Updated January 03, 2009
In March 2006, President George W. Bush (43) set a 200-year record, becoming the most veto-less President since the early
1900s. The last President to exercise no vetoes at all was James Garfield, who held office only six months before being shot. (What is a veto?)
When President Bush had been in office 1,889 days, he had signed 1,091 bills and vetoed zero. President Monroe vetoed his first bill on day 1,888, 4 May 1822. Neither Adams nor Jefferson exercised a veto. Prior to President Bush, Garfield is the most recent president who failed to exercise executive veto power.
However, in the early days of the Republica, when Jefferson and Adams were President, Congress was a part-time legislative body. Consequently, the number of bills introduced was minuscule compared to day, giving those Presidents potentially fewer opportunities to exercise the veto.
As a blunt instrument, the Presidential veto serves to stop (perhaps temporarily) the advance of legislation. However, the threat of a Presidential veto can sometimes move Congress closer to the legislative vision held by the Executive.

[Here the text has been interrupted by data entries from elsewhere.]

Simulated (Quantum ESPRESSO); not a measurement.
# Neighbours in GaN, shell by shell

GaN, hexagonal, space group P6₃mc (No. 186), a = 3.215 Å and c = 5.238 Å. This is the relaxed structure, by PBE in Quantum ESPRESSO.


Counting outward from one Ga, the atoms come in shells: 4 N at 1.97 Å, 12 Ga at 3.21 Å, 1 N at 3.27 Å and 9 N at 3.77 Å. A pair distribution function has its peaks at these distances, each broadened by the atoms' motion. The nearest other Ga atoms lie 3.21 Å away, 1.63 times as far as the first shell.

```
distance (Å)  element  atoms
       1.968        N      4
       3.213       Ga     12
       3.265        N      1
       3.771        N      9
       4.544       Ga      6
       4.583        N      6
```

The Constitution does not explicitly grant the President the power to "veto" -- but Article 1, Section 7 implies this power:
Every Bill which shall have passed the House of Representatives and the Senate, shall, before it become a Law, be presented to the President of the United States; If he approve he shall sign it, but if not he shall return it, with his Objections to that House in which it shall have originated, who shall enter the Objections at large on their Journal, and proceed to reconsider it.
Sources: Christian Science Monitor and US Senate.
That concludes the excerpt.